Although many entrepreneurs seeking capital approach angel investors, friends or family, or venture capitalists for the money, an alternate source of lending always exists with an investment banker. Investment banking is an alternative lending source where a borrower seeks significant capital for a venture.
By definition, “An investment bank is a financial institution that assists individuals, corporations and governments in raising capital by underwriting and/or acting as the client’s agent in the issuance of securities. An investment bank may also assist companies involved in mergers and acquisitions, and provide ancillary services such as market making, trading of derivatives, fixed income instruments, foreign exchange, commodities, and equity securities.”
This definition has two main points:
An investment banker:
1. Helps raise capital by helping issue securities, and
2. Helps companies merge together, purchase another company through an acquisition, and develops all types of financial instruments for both domestic and international options.
Two simple examples:
In May 2012, Facebook (FB) offered an IPO to the buying public, and “went public” in the vernacular definition. The IPO, although reportedly oversold, did not increase in value beyond the first few minutes of trading. In fact, the trading volume was so high that NASDAQ computers were swamped, and the stock began what was to be a downward spiral. Since the offering did not go well in the market, Morgan Stanley’s Michael Grimes drew enormous criticism for the FB offering’s lack of success.
Why did this occur? Morgan Stanley had performed the mandatory due diligence on the company and heavily advised what the opening stock share value should be, when FB stock was tendered. Facebook Finance Chief David Ebersman purportedly relied on Morgan Stanley’s expertise, and followed its recommendation.
Since the offering did not go as planned, the investment banker looked somewhat incompetent – which is very unusual for a firm started over a century ago by J. P. Morgan.
Do not misunderstand. The FB owners got wealthy— just not as initially wealthy as they thought they would get. Morgan Stanley, on this occasion, did not accurately predict the market. As a matter of fact, the market makers on the first day of trading were buying and selling to keep the value at the offering price at the end of trading on the first day.
In 1901 J.P. Morgan acted as an investment banker, and with attorney Elbert Gary, founded the U.S. Steel Corporation with the assistance of Charles Schwab, who was Andrew Carnegie’s protégé– and right hand man.
The corporation merged Andrew Carnegie’s Carnegie Steel Company, (Elbert) Gary’s Federal Steel Company, and William Henry “Judge” Moore’s National Steel Company and created what was considered a monopoly (known in 1901 as a trust).
The merger was capitalized at $1.4 billion ($39.11 billion in 2011 dollars) and created the first billion dollar corporation in the United States. Charles Schwab was placed as the president of US Steel until 1930 and at one point US Steel was the largest steel producer in the world.
Investment Banks Are Unlike Commercial or Retail Banks
Two quick points:
1. Investment banks do not take deposits.

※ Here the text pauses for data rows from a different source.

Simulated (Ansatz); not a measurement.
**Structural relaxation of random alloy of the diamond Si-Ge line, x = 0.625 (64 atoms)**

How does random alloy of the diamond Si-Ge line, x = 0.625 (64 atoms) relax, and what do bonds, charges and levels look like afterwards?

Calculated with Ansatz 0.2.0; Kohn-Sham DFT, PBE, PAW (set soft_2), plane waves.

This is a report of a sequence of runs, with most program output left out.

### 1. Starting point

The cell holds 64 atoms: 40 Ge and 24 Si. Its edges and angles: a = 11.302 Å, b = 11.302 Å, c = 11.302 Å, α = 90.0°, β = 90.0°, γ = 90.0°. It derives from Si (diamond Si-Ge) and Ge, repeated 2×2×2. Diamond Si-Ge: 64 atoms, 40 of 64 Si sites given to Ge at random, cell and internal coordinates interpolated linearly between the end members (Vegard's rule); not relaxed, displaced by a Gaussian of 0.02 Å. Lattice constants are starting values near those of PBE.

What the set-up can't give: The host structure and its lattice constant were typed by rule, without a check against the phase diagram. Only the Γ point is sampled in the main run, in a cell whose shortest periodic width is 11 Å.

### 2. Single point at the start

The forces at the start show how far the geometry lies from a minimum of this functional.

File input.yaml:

2. Advisers who provide Investment banking services must be licensed by
• The Securities & Exchange Commission (SEC), and
• Financial Industry Regulatory Authority (FINRA).
Investment banks usually:
• Trade securities for cash or other securities,
• Underwrite securities
• Promote securities (as in the FB example, above) including assisting in the sale of securities
• Assist pension funds, hedge funds, mutual funds, in the purchase of securities.
Investment banks advise on both the sale (private) and buying (public) side of securities.
• The private side has insider information which cannot be revealed to buyers.
• The public side provides stock analysis and provides non-insider information to the public.
Any conflict of interest between the buying and selling public is removed by a “Chinese Wall” which does not allow information sharing between both sides of the business, and especially with specifically private information, which is never to be shared with the public.
The Organizational Structure
Investment banking is divided into three principal categories of service:
1. Front office activities, which include investment banking, sales and trading, and equity research.
2. Middle office activities, which include risk management, treasury management, internal controls, and corporate strategy.
3. Back office activities, which include data-checking trades that have been conducted, ensuring that they are not erroneous, and executing the required transfers.